Most students learn the standard construction forms for the conditional forms in English. There are, however, a number of alternate forms used with the conditional. The first page provides a look at alternate forms for the first conditional, while the second page provides alternate forms for the second and third conditionals.

To improve your understanding of conditionals, this conditional forms page reviews each of the four forms in detail. To practice conditional form structure, this real and unreal conditional form worksheet provides a quick review and practice exercises, the past conditional worksheet focuses on using the form in the past. Teachers can use this guide on how to teach conditionals, as well as this conditional forms lesson plan to introduce and practice the first and second conditional forms in class.

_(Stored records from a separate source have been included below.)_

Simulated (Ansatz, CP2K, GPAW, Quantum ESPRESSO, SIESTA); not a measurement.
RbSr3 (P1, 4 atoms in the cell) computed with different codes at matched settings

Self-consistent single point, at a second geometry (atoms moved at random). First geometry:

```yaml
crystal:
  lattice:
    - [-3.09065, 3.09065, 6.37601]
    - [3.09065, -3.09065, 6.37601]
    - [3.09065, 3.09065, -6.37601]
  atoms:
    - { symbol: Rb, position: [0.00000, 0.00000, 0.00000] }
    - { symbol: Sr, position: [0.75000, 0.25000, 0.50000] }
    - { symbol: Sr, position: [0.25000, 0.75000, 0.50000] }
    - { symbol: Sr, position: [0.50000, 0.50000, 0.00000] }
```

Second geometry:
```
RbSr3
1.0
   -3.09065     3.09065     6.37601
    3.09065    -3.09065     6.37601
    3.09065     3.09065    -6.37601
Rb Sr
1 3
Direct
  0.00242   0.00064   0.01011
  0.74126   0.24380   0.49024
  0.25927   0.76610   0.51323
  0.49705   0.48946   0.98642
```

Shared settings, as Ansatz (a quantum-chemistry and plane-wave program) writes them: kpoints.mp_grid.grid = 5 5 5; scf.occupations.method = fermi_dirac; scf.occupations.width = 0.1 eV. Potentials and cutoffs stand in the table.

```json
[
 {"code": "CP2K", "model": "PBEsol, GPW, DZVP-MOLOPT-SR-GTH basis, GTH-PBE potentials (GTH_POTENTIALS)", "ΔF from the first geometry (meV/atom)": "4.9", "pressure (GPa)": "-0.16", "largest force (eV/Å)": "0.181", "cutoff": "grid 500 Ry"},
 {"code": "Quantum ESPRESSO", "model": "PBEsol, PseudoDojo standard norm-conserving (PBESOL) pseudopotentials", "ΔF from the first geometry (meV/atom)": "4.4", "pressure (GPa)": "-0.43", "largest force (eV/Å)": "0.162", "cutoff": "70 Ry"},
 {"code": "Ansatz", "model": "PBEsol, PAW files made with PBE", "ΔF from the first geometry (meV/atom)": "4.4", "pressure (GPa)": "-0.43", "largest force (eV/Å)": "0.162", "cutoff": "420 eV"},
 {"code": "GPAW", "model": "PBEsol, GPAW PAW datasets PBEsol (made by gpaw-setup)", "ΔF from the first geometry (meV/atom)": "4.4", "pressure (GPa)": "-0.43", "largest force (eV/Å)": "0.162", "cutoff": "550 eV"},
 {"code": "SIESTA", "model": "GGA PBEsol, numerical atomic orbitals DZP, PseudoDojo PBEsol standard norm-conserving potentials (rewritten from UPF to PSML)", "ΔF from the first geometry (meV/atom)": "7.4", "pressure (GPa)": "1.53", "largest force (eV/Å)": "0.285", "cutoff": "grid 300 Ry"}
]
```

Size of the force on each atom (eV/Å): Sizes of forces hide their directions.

First Conditional Alternate Forms

Going to

'Going to' is often used to replace 'will' in the first conditional. This is often done to emphasize a certain result.


If you apply to that school with your excellent marks, you're going to be accepted!

'Going to' is also used to mean 'intend to' after 'if'.


If you're going to skip school, you certainly won't pass your exams.

Present Perfect

With the first conditional, the present perfect is used to focus on the completion of an action.


We'll meet for lunch if you've finished your work.


'Should' implies that something is possible, but improbable.


If he should arrive, we'll invite him along to dinner.

This is stronger than in the second conditional in which an unreal or imaginary situation is presented. Compare:

If he studied, he'd pass the exam.

In this example, I am sure that the student will NOT pass the exam, the second conditional expresses an IMAGINARY situation.

If he should study, he'll pass the exam.

In this case, I think that the student will probably not study, but if he does, he'll pass the exam.

Happen to / Should happen to

These two forms emphasize the chance nature of the conditional. In this way, the condition, while still true, is a less likely to occur.


If they happen to come to town, we'll have dinner.
If he should happen to get stuck in that town, he'll be able to find a hotel room for the night.

Modals in Result Clause

Modals can be used in the result clause to indicate future possibilities, permission and advice.


If you finish your homework, you can go out and play.
You should see a doctor if you continue to feel bad.
If you arrive early, you might give Tom a call.

If and Adjectives

With the verb 'to be' plus and adjective, the subject and verb of the 'if' clause can be omitted. The result clause follows in the imperative form.


If interested, apply for the position.

Provided (that), As long as

'Provided (that)' and 'as long as' are used to instead of 'if' to show specific conditions that must be met in order for something to happen.


Provided he finishes his studies, he'll find an excellent job.
As long as she pays off the loan, the house will be hers at the end of next year.

Second Conditional Alternate Forms

Could in Result Clause

Modals can be used in the result clause to indicate hypothetical possibilities.


If you were more serious about your work, you could find a new job.

Were to

If followed by subject + 'were to' emphasizes the hypothetical character of the statement.


If I were to buy a new car, what would you say?

If it were not for

'If it were not for' emphasizes that one event depends on another for completion. This form is often used to show the negative results without a certain person or thing.


If it weren't for his dedication, this company wouldn't exist!


'Supposing' is used in place of 'if' to emphasize the imaginary. It is more commonly used in everyday speech.


Supposing he came to visit you, what would you do?

Third Conditional Alternate Forms

Modals in Result Clause

Modals can be used in the result clause to indicate past hypothetical possibilities, permission and advice.


If he had known, he could have given you a hand.
You might have finished the assignment on time, if you had planned more carefully.
If you hadn't prepared, you should have told the professor.

But for

'But for' replaces 'if not' and is followed by a noun. It is usually used in formal speech.


But for our savings, we wouldn't have been able to make the payments.

If it hadn't been for

'If it hadn't been for' emphasizes that one event depended on another for completion. This form is often used to show what the negative results would have been without a certain person or thing.


If it hadn't been for Jack, we would have failed.

Mixed Conditional

A result clause can use the conditional to express a present hypothetical result based on a past action.


If she hadn't helped me, I wouldn't work here now.